This is a follow up to an earlier article on microservice architecture implementation principles. It was promised back then to get back to the question of “when to use microservices”.
A bit of history
The overall architecture pattern of microservices was successfully implemented in 2010-ish. That was an endeavor on the part of a few big & successful companies, namely Amazon, Netflix, Twitter. What followed that I would call nothing but a hype.
The reasoning of the followers from the startup space may seem pretty logical:
- If “big guys” adapt microservices AND I want to be like “big guys” THEN I should use microservices too.
- Microservices is the next “big thing”, so I should jump on the bandwagon ASAP.
- If we won’t use microservices right from the start we’ll end with a painful & costly rewrites down the line.
However, this reasoning overlooks some of basic objections:
- There is a ladder of growth steps between a “big guy” and a fresh startup. It’s just too different context to assume such simplistic reasoning may actually work.
- Rarely any new tech piece renders previously well-established items obsolete overnight. In most of the cases a new item gets it’s share of the space and becomes an option to consider.
- Development costs of early distributing the system can be prohibitive for a company struggling to survive. Most of startups are in such a situation, so realization of that cost comes too late.
Business / organization first
From my experience there’s only one definitive criterion in regards to “when to use microservices”. That criterion is business / organization context. All early successful adopters of microservices were massive organizations. 20 years in business but less than 100 people on board and Basecamp is totally happy with what its CTO David Heinemeier Hansson coined as “Majestic Monolith” architecture approach.

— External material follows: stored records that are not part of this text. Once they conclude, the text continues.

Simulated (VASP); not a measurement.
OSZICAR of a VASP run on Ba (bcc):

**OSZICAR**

Is that a coincidence? I doubt so. There are inherent technical properties of microservices architecture approach which makes it a natural choice for an organization to adhere to it if the business context is right:
- Independent teams behind each microservice. Even if it’s just one man. At the same time one man team is obviously an anti-pattern due to the intolerable bus factor value. Anyways headcount is the primary driver of standing costs for a typical software product company. You have to get to the point of affording enough people business-wise.
- Massive scale & heterogenous nature of workloads. Shaping up compute resources consumption on individual microservice basis per workload needs is the sweet payoff of the architecture approach which isn’t available in monolithic approaches by design. You still have to get to that point business-wise first.
- Portfolio/platform offering. Reusing existing microservices as building blocks of new portfolio/platform pieces is a natural choice. For a new piece it lowers time to market and total cost of ownership. It makes the portfolio/platform strategy of the organization much more flexible. And you still have to get to that point business-wise.
Everything is a tradeoff
I can’t overstate the importance of that statement in CS / IT. There’s no silver bullet and anyone saying the opposite unlikely to really understand what they are talking about.